MapReduce: simplified data processing on large clusters on ShortScience.org

scholar.google.com

MapReduce: simplified data processing on large clusters
Dean, Jeffrey and Ghemawat, Sanjay
ACM Communications of the ACM - 2008 via Local Bibsonomy
Keywords: imported

Summaries/Notes 2

[link] Summary by Shagun Sodhani 8 years ago

The paper introduced the famous MapReduce paradigm and created a huge impact in the BigData world. Many systems including Hadoop MapReduce and Spark were developed along the lines of the paradigm described in the paper. MapReduce was conceptualized to handle cases where computation to be performed was straightforward but parallelizing the computation and taking care of other aspects of distributed computing was a pain.

A MapReduce computation takes as input a set of key/value pairs and outputs another set of key/value pairs. The computation consists of 2 parts:

1. Map — A function to process input key/value pairs to generate a set of intermediate key/value pairs. All the values corresponding to each intermediate key are grouped together and sent over to the Reduce function.
2. Reduce — A function that merges all the intermediate values associated with the same intermediate key.
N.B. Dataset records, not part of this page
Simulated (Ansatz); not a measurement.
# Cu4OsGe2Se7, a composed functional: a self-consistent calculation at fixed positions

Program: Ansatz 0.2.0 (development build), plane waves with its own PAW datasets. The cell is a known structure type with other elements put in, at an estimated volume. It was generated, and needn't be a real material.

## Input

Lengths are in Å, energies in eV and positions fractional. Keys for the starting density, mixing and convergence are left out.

The Map/Reduce primitives are inspired by similar primitives defined in Lisp and other functional programming languages.

A program written in MapReduce is automatically parallelized without the programmer having to care about the underlying details of partitioning the input data, scheduling the computations or handling failures. The paper mentions many interesting applications like distributed grep, inverted index and distributed sort which can be expressed by MapReduce logic.

#### Execution Overview
When MapReduce function is invoked, following steps take place:

1. The input data is partitioned into a set of M splits of equal size.
2. One of the nodes in the cluster becomes the master and rest become the workers. There are M Map and R Reduce tasks.
3. The Map invocations are distributed across multiple machines containing the input partitions.
4. Each worker reads the content of the partition and applies the Map function to it. Intermediate results are buffered in memory and periodically written back to local disk.
5. The locations are passed on to the master which passes it on to reduce workers. These workers read the intermediate data and sort it.
6. Reduce worker iterates over the sorted data and for each unique intermediate key, passes the key and intermediate values to Reduce function. The output is appended to an output file.
7. Once all map and reduce tasks are over, the control is returned to the user program.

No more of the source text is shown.